News / Opinion / Columns

Harrop: Is your bank too liberal?

By Froma Harrop
Published: April 15, 2023, 6:01am

What do you want your bank to be?

I want mine to be nearby. I want it to have nice tellers. I want my deposits to be government insured in the event of a failure. Check, check, check.

Should I worry that my bank is too woke, whatever anyone means by “woke” these days? Right-wingers are peddling the argument, tailored for the rubes, that when financial institutions factor such concerns as the environment, social equity and governance into their business, they are endangering themselves.

Donald Trump Jr. tweeted that the failure of Silicon Valley Bank “is what happens when you push a leftist/woke ideology and have that take precedent over common sense business practices.”

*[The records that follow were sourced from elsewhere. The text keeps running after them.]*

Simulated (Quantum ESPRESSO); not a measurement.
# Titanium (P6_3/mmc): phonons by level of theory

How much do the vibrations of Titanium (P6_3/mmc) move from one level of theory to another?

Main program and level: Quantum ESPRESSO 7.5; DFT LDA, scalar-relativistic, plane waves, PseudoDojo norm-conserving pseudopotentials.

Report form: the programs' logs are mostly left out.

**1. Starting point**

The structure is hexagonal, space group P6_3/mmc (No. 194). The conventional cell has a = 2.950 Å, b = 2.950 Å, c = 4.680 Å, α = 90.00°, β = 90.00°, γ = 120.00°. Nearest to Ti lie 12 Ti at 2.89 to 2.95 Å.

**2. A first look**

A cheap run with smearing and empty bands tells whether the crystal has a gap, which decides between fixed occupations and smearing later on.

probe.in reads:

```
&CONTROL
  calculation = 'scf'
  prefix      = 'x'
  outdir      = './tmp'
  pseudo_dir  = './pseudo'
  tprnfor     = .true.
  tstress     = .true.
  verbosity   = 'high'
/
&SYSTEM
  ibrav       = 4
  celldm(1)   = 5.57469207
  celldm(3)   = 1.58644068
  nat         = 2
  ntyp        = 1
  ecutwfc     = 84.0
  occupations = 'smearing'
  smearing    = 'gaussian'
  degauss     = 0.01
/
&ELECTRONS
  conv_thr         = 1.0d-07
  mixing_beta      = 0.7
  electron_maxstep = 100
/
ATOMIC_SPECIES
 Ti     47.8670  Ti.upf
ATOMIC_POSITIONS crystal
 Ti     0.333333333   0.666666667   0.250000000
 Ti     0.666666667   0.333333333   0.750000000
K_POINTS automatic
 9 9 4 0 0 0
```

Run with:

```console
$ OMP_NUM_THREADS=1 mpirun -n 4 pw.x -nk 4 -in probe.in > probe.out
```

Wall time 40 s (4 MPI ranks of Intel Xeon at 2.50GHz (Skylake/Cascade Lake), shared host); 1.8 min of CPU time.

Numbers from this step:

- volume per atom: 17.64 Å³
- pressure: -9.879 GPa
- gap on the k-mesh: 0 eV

Wonder how he would explain his father’s six bankruptcies. Leftist ideology was probably not behind them, but something must have taken precedence over “common sense business practices.”

Wall Street Journal columnist Andy Kessler, noting that SVB’s bank board was 45 percent women and had one Black and one “LGBTQ+” member, opined that SVB may have been “distracted” by diversity concerns. It happened that the board was over 50 percent white and male, but hey.

If a private company adopts policies and hiring practices antithetical to its business interests, then it suffers. That said, the executives and stockholders at Bank of America, JPMorgan Chase and Citigroup — companies accused of wokeness — are doing quite well, thank you.

One of SVB’s big customers was Peter Thiel’s Founders Fund. Thiel is a multibillionaire entrepreneur and major backer of Donald Trump and other right-wing pols.

SVB went under because of problems in risk management.

As for his banking acumen, Thiel had previously put millions in GloriFi, an “anti-woke” bank that collapsed in a spectacular manner.

It seemed a group of superrich investors thought they could make some bucks marketing a bank for “plumbers, electricians and police officers” who are “fed up with big banks that don’t share their values.”

The idea of peddling patriotic banking to the little guys was born in some festive plutocratic gatherings held in the 16,000-square-foot Dallas home of investor Toby Neugebauer.

GloriFi was to offer the usual banking services: accounts, credit cards, mortgages and insurance. But the hook was the claim it would give good Americans the freedom to celebrate “love of God and country.” It was offering “respect” for people they insisted “don’t feel loved,” Neugebauer said. Flags and pictures of blue-collar workers surrounded by family filled its website.

One thing GloriFi was not offering the plumbers, electricians or police officers was advantageous interest rates.

Having burned through $50 million, GloriFi shut down in November under a fusillade of anti-woke mismanagement.

For example, it tried but failed to make credit cards out of the material used for shell casings. Neugebauer abused its employees when in his cups, which was a lot of the time, according to The Wall Street Journal.

GloriFi stiffed vendors. (Would that include electricians and plumbers?) It did provide work for police who were called to a P.F. Chang’s in Dallas, when Neugebauer angrily threatened to ruin the life of a high-ranking employee who wanted to leave the company.

GloriFi must have had Bank of America quaking with fear.

The enterprise shut down in November, right after Thiel spent $32 million trying to elect a Congress to his liking. The super-patriot was also obtaining a passport from Malta. That gave him citizenship in four countries.

As Thiel apparently sees it, America is where you make your money, not where you pay taxes. (He used a chink in United States tax law to shelter $5 billion from federal taxes.)

Paying taxes, after all, is a job for the plumbers, electricians and police officers.